Country’s political problem is cultural
I love it. Our fearless correspondent and knower of everything, Bob McClellan, has finally crossed the Rubicon, by comparing Trump to Hitler, and the Republicans to the Nazis. I, too, am distressed with Washington, but I think that Bob is both misdirected and carries things too far (Current political environment dangerous to democracy, July 18, 2018).
When I went to college at Berkeley in the '50s, Eugene Burdick was a very popular professor there in the Political Science department. He had recently written a book that was a must read for all of us youngsters: The Ninth Wave. His thesis was that political power could be obtained by offering possible and probable followers an object of fear and hate. This approach has worked well over the years in many countries, and has only intensified in the United States.
So today, we are confronted with a system of tribal hatred and rivalry. Both parties go after each other tooth and nail. Their focus is primarily on gaining more power and defeating the other guys. As a result, they ignore the major problems we face, speak dishonestly to voters, and do anything for votes. Look at the current practice of negative political ads. Is Rosendale really such a horrible human being? Is Tester?

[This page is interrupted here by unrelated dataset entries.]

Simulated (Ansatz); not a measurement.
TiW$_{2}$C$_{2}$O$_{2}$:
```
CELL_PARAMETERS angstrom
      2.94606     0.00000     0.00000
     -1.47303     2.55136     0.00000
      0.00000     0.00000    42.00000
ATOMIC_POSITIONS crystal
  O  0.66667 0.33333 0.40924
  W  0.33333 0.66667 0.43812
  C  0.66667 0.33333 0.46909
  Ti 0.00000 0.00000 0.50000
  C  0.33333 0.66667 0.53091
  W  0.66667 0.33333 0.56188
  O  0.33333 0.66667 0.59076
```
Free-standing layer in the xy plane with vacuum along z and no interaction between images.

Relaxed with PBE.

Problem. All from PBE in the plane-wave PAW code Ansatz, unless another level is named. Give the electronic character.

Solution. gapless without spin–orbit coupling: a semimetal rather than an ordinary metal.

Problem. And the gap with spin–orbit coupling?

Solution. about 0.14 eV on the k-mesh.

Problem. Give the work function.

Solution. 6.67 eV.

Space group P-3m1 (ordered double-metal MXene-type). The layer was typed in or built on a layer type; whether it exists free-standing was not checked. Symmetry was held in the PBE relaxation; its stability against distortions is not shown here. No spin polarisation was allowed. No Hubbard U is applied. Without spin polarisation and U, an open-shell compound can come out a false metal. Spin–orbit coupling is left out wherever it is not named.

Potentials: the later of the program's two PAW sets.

The problem seems to me to be a cultural one. Politicians from both parties are enemies, not respectful friends. They slam each other’s ideas regardless of merit. Real cooperation is off the table. The vast number of members of Congress claim to be faithful Christians or Jews. Where were they on the day their Sunday school teacher covered love thy neighbor as thyself? As a body, Washington is clearly dysfunctional, and, of course, the cost is borne all of us (including Bob McClellan.)